Keep in mind that the context of my original comment was with respect to having "premium" devices. People pay thousands of dollars for a Macbook because the hardware and the software feel very high-end. The UI/UX is generally seamless. Stuff "just works". There are regular updates. Any software written for MacOS will work on any other Mac, because the hardware/software integration is so tightly controlled. Is it perfect? No. Are there things Linux does better? Sure. But taking the entire Apple ecosystem into account, it feels cohesive and thoughtful, and it feels like it's worth the money.
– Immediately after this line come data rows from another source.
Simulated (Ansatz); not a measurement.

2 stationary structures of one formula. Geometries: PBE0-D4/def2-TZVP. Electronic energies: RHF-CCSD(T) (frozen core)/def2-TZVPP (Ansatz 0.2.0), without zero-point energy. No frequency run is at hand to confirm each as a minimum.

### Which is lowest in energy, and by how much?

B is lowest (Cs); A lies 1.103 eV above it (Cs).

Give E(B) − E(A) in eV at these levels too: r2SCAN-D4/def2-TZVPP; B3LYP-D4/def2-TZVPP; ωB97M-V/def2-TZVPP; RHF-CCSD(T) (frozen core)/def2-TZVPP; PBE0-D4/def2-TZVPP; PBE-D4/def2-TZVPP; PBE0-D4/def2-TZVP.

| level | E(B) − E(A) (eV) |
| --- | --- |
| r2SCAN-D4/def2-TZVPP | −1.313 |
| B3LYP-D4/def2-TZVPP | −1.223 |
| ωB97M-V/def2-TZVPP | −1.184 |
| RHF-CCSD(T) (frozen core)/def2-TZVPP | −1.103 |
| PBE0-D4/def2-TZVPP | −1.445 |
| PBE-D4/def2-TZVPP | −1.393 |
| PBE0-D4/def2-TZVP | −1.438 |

Contrast that with Linux. With many Linux distros, it doesn't "just work." The OS itself can change very often. The software ecosystem is fragmented. You have to use apt or yum or some other package manager. Sometimes you need five different package managers to install the software you want! On top of that, you can't necessarily run all Linux software on every distro or any hardware. There's little to no UX/UI consistency. As someone else pointed out, Qt vs GTK apps can and do look totally different and there are no style guides or any enforcement mechanisms to make sure that users enjoy the experience. It's the wild west, which is good in many ways, but in the context of making a device feel like a premium device, a wild west methodology fails that criteria pretty hard.

In other words, Linux is fantastic for computer nerds like us who like tinkering with things and don't mind rolling up our sleeves and getting our hands dirty. But it is no way, shape, or form a "premium" experience.